For the past few years, the road has been rocky for multifamily investors and lenders. With signs that the headwinds may be lessening, PGIM’s Stephanie Wiggins provides her perspectives on what we might see moving forward.
From an investor’s standpoint, how has underwriting of multifamily acquisitions become more complicated?
There is no such thing as a plain vanilla deal anymore. Deals have become more complicated especially with continued market uncertainty including rising cost of capital driven by interest rate volatility; significant increases to staffing/real estate taxes/insurance costs; and quickly changing due diligence requirements. In addition, although the investment sales market is showing signs of improvement, there are still many buyers and sellers that have not had a “meeting of the minds” regarding valuations and sale prices. All of these conditions are stressors on the underwriting and analysis of multifamily opportunities.
From a lender’s standpoint, has underwriting for multifamily properties, whether acquisition, development or refinancing, grown stricter or more lenient compared to a few years ago?

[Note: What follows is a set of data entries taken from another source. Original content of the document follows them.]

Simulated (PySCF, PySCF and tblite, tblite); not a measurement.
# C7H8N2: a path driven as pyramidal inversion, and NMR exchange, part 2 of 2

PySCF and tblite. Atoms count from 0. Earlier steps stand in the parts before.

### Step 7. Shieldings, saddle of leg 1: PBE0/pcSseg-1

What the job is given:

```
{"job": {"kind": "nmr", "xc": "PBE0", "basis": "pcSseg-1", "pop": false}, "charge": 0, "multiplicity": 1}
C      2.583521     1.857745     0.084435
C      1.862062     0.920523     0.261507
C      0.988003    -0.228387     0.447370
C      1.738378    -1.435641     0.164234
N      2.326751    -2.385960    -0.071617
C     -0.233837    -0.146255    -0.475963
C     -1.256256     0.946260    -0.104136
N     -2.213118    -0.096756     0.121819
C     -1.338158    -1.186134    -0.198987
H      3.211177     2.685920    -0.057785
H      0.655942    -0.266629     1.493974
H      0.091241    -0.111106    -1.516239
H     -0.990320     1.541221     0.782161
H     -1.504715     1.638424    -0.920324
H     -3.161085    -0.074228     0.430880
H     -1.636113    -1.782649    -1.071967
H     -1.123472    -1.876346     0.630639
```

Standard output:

The pipeline is becoming much more equally yoked between refis and acquisitions. Despite the stressors mentioned previously, the abundance of capital in the market have instigated more favorable terms. We heard from both Fannie and Freddie that they want to “win” and we are seeing more 1.25 debt service coverage ratios and 35-year amortization for good deals with good sponsorship. These relaxed criteria have been huge drivers of agency business as they are helping bridge the gap in proceeds and support deal viability.
What acquisition strategies are you seeing more of among your clients?
They seem to be targeting assets early in their life cycle, including properties still in lease-up, because they’re trying to capture potential upside and negotiate favorable pricing. More clients are interested in acquiring newly built properties, even during the construction stage.
In addition, there has definitely been an uptick in older, value-add deals changing hands. This has been driven by recapitalization needs, fund life cycle constraints, or shifting sponsor priorities and business models. It’s also a cheaper price point.
What financing challenges are clients bringing to you and your team today that weren’t as common before the Fed began its rate increases?
In some cases, sponsors are being forced to bring more equity to the table, or to seek more expensive mezzanine solutions, and so we’re seeing a lot of cobbling together of different resources, which, quite frankly, at times, raises the cost of capital. Valuation uncertainty and rapid swings in the 10-year Treasury are making it difficult to price deals accurately, which is complicating both acquisitions and refis.
But in the end, innovation and creative structuring typically prevails. We’re seeing lots of innovation in how bridge loans are being structured and hybrid capital stacks, and so it’s pretty exciting.